Here’s an interesting chart:
This chart comes from a new paper by Taeho Kim of the University of Chicago, who investigated the rate of police-related homicides in cities that adopted body cams vs. those that didn’t. There are, of course, lots of things going on that could mess up these results, so Kim used an experimental design that depended on “idiosyncratic variation in adoption timing that is attributable to administrative hurdles.” This provides a fairly random way of creating a treatment group vs. a control group.
As you can see, agencies that adopted body cams saw a substantial reduction in police homicides: from 0.39 per 100,000 in 2013 to 0.27 in 2019. By contrast, agencies that didn’t adopt body cams showed no change.

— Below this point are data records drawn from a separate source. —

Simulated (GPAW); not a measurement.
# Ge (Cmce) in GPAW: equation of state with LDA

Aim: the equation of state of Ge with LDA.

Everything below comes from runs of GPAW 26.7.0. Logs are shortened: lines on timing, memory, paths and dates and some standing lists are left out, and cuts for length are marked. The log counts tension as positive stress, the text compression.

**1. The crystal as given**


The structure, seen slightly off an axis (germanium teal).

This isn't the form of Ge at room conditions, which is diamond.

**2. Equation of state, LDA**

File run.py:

And there’s more: virtually all of the decline in police homicides was due to reductions in killings of Black and Hispanic suspects. Nor was anything else affected. Arrests stayed at their previous levels, suggesting that body cams didn’t reduce policing effort. Kim also found that public opinion toward the police improved in jurisdictions that adopted body cams. On a purely monetary basis, Kim estimates that adoption of body cams is a big cost-benefit winner simply by reducing payouts from lawsuits over excessive use of force.
This is a very tricky bit of research, since there are lots of reasons that police homicides might go down in some areas and not in others. Nonetheless, by comparing lots of different agencies instead of changes in a single agency, Kim has advanced what we know about body cams.